Not all veterans will be leaders. We hired one and he had the certifications to boot - A+, Network+, Security+, CAPM, CEH, now working on his CISSP. Unfortunately, this guy is lazy, doesn't know his IT stuff nor what to do, and he gets sensitive when questioned. We found out later that he took the certification classes and memorized the answers so he passed. Nothing really stuck with him. And now we're stuck with him. My advice, interview well with extensive technical questions; that was our mistake. This guy is giving us a bad experience with veterans. Like I said, not all veterans will be leaders. Some of them just want a job and do enough to stay in the payroll, sometimes not even enough.


Military officers are selected for leadership and are trained to be leaders. By and Large, most do a promising job. There may be an odd aberration. But these days there are hardly any corporates looking for military talent espacially in Operations and Supply Chain domain. I am facing this problem. This is despite the fact that I have an experience of directly managing two war logistics nodes in India. Sometimes its so difficult to make the recruiters understand that 'Corporate experience' for a military veteran is much more challenging in military, if you treat the military experience as Corporate experience. The problem is both ways.


Great article and a must read for the 'talent acquirer' amongst us. It does seem that ex-military leadership is a talent pool that we are not tapping into properly - although my gut feel would be that the US is better at this than Europe. A BP I worked with a number of ex-army officers and would also say that your list of transferable skills reflects some of the outstanding behaviour I came across there.

Ted Daywalt,

The comment that "they often find it difficult to convince employers that their experience applies to the business world" is used by many at DOL and VA to justify the hundreds of millions of dollars they spend to "help" veterans. In reality, the overall veteran unemployment rate has ALWAYS been lower than the national unemployment rate. In November 2015 the overall veteran unemployment rate was 3.9% versus the national unemployment rate of 5.0%. While there are some veterans who have problems getting work (just like their civilian counterparts), the numbers prove that veterans have been finding jobs at a better rate than non-veterans. There are many reasons for their success.

Brian Rucker,

While I see the logic in your argument Ted, I fear your analysis of the statistics may be overly myopic. Evaluating the difficulty that transitioning veterans face convincing employers that their experience is relevant by analyzing the composite unemployment rate of all veterans - as you have done here - inappropriately attributes statistical data and entirely misses the key issue in question.

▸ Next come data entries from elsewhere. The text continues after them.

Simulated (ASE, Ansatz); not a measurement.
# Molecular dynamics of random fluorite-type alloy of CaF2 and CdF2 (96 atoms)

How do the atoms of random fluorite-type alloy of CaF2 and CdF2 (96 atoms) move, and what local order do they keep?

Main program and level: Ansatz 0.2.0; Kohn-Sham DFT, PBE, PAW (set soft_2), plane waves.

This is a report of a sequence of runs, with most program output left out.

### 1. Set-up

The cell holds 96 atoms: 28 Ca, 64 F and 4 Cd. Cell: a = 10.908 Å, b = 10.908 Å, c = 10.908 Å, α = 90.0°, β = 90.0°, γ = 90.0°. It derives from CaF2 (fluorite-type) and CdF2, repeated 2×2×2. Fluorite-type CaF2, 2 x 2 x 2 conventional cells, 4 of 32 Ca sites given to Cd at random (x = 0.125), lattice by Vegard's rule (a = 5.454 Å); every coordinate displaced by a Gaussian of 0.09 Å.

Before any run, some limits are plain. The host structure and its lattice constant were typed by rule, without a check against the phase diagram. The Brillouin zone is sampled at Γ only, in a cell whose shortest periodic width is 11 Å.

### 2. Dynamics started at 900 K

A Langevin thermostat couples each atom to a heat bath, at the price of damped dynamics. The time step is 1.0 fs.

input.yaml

Focusing first on the topic of the veterans unemployment rate versus the national unemployment rate: your analysis ignores the details of those numbers. The most recent annual data from the DOL, and every annual report dating back to 2011 (and I suspect even further back than that) shows that while the composite unemployment rate for veterans is in fact lower, it's not until you reach veterans in the 45-54 demographic that the overall comparison aligns with the reality of the veterans. Veterans in every demographic under 45 years old see unemployment rates well above their non-veteran peers. Even after 45, the unemployment rate of veterans versus their non-veteran peers is roughly on par. So why is the composite unemployment rate of veterans lower than the national average? Because the smaller population of veterans, and the relative distribution of veterans in terms of age, means that the influence of older veterans is disproportionately stronger on overall unemployment rates of veterans than is the influence of older non-veterans on the national unemployment rate.

The empirical data factually supports the hypothesis that "[transitioning veterans] often find it difficult to convince employers that their experience applies to the business world." Consider the likely age demographic of the veterans referenced in this article, and in this particular quote; they are, by and large, mid-career veterans in the 25-34 and 35-44 age demographics. In other words, these veterans do factually experience unemployment rates higher than their non-veteran peers; a trend that manifests itself in longer, less rewarding employment searches and is appropriately articulated by the quote in question.

As a final point, focusing solely on the unemployment rate of veterans lends no consideration to the quality of that employment. Veterans, more so than their non-veteran peers, know what it means to have meaningful employment - something they look for in their post-military lives. The focus on helping veterans find jobs rather than meaningful careers, as is so often the case, is a key contributing factor to turnover rates of upwards of 70% for veterans (Officer and Enlisted) in the first two years of their post-military career. We agree that millions of tax dollars have been wasted on ineffective, and often disabling, veteran employment programs; but I sense we disagree on why those programs are failing.


I've found that I have no problem finding a job as long as the job requires me to be overseas 100% of the time and working with the military. I retired from the army after 20 years so I could be home with my family. Unfortunately, after applying to hundreds of state side jobs that I met the qualifications for, I am still working 8 time zones away from my family. Getting a job may be easy for a vet but getting the job you want is difficult, especially for a mid level leader.


Enjoyed reading this article.....the 6 reasons are solid and must for 'business leadership' or in 'enterprise governance' today. However, this will NOT work as a blanket model.....the talent from FORCE's need strong assessment & multiple distillation to get these 6 STARs as convertible qualities in different context. In various times/experiences, i have noticed they do not know how to UNLEARN few things which impacts these 6 itself....... 1) change in work environment {got done; do it yourself} 2) Inclusive decision making {co-creation} 3) Adaptability in managing diverse workforce {managing disorder....!!}....etc. Yes, there is potential with veterans, but careful assessment & match is the key.


Agree with your comments. However, would like to add that there are a group of veterans who have past experience of having served with defence civilian force. These personnel by and large have the experience of both co-creation and adaptability in managing disorder. Yes the problem of not knowing how to unlearn may be there in certain individuals, but with correct guidance it should not be very difficult. The onus to 'unlearn' and adapt is that of veteran ...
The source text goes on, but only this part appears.